178 Conn. App. 575
Conn. App. Ct.2017Background
- Defendant Tyriece S. Fuller was convicted after a jury trial of multiple offenses including conspiracy to steal a firearm, conspiracy to commit larceny, several narcotics offenses (including within 1500 feet of a school), and criminal possession of a firearm. One burglary conspiracy charge was dismissed at trial.
- Charges arose from controlled purchases and a task force investigation in Bridgeport in 2012. Defendant did not testify at trial.
- Defense counsel requested permission under Practice Book § 40-10 to provide the defendant with redacted copies of the state’s disclosure; trial judges denied those requests, citing security and prior rulings. The defendant reviewed disclosed materials in counsel’s presence and via other means (FOIA, courthouse review, attorney review in jail).
- After conviction, Fuller argued on appeal that denying him personal possession of discovery violated his federal and state constitutional rights (counsel, due process, fair trial), and alternatively that the trial court abused its discretion or committed structural error.

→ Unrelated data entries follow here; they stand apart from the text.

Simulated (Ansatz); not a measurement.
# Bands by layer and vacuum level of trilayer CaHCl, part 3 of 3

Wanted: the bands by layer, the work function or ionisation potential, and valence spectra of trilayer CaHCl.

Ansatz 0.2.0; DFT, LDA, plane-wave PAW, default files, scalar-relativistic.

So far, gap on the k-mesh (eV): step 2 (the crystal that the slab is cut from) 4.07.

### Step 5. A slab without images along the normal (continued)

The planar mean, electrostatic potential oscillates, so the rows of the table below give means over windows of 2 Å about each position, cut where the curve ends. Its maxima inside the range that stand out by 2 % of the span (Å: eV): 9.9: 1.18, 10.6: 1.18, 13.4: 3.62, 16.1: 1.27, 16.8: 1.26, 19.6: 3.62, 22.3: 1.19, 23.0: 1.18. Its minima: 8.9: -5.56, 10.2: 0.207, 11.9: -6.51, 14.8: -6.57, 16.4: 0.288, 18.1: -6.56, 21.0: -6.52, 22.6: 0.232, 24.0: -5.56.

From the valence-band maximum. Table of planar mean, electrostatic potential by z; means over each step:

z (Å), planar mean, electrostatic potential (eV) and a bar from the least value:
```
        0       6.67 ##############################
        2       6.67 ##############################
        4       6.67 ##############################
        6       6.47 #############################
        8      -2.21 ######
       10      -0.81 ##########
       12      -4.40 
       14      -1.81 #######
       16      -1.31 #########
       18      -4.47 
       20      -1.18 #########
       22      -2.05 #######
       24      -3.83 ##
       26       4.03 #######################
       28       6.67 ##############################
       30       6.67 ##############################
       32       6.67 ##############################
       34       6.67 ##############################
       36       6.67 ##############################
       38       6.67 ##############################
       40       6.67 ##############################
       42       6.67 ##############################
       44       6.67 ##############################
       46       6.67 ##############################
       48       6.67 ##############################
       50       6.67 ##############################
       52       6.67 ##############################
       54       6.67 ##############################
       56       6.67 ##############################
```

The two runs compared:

- The trial court denied motions to give Fuller copies; appellate review focused on whether the constitutional claim was preserved and whether the denial constituted an abuse of discretion.
Issues
| Issue | Plaintiff's Argument | Defendant's Argument | Held |
|---|---|---|---|
| Whether denying defendant personal possession of discovery violated constitutional rights (counsel, due process, fair trial) | State: denial did not implicate constitutional rights; discovery is procedural under Practice Book | Fuller: denial deprived him of ability to assist counsel and impaired rights to counsel and due process | Not reviewable on preserved constitutional grounds; claim fails Golding prong that discovery denial is constitutional magnitude |
| Whether denial of discovery copies was an abuse of discretion | State: court reasonably protected jail security and prior rulings; defendant had access via counsel | Fuller: needed copies to meaningfully participate and review evidence | No abuse of discretion — defendant had multiple opportunities to review materials with counsel or agents and no compelling reason shown for separate possession |
| Whether any error was structural | State: any error, if at all, was harmless or non-structural | Fuller: if constitutional error, it was structural and required reversal | Court did not reach structural error claim because it found no improper denial of personal possession |
| Whether defendant’s motions and pro se filings preserved constitutional claim | State: motions were not framed as constitutional claims; hybrid representation not allowed | Fuller: his counsel filed motions requesting redacted copies; those preserved the issue | Claims were not properly preserved as constitutional; court declined to consider them under Golding |
Key Cases Cited
- State v. Golding, 213 Conn. 233 (defendant may obtain review of unpreserved constitutional claims if four-part test met)
- In re Yasiel R., 317 Conn. 773 (modification of Golding framework)
- Weatherford v. Bursey, 429 U.S. 545 (criminal defendant has no general constitutional right to discovery)
- State v. Sewell, 95 Conn. App. 815 (procedural discovery rights under Practice Book do not themselves create constitutional rights)
- State v. Gethers, 197 Conn. 369 (no right to hybrid representation)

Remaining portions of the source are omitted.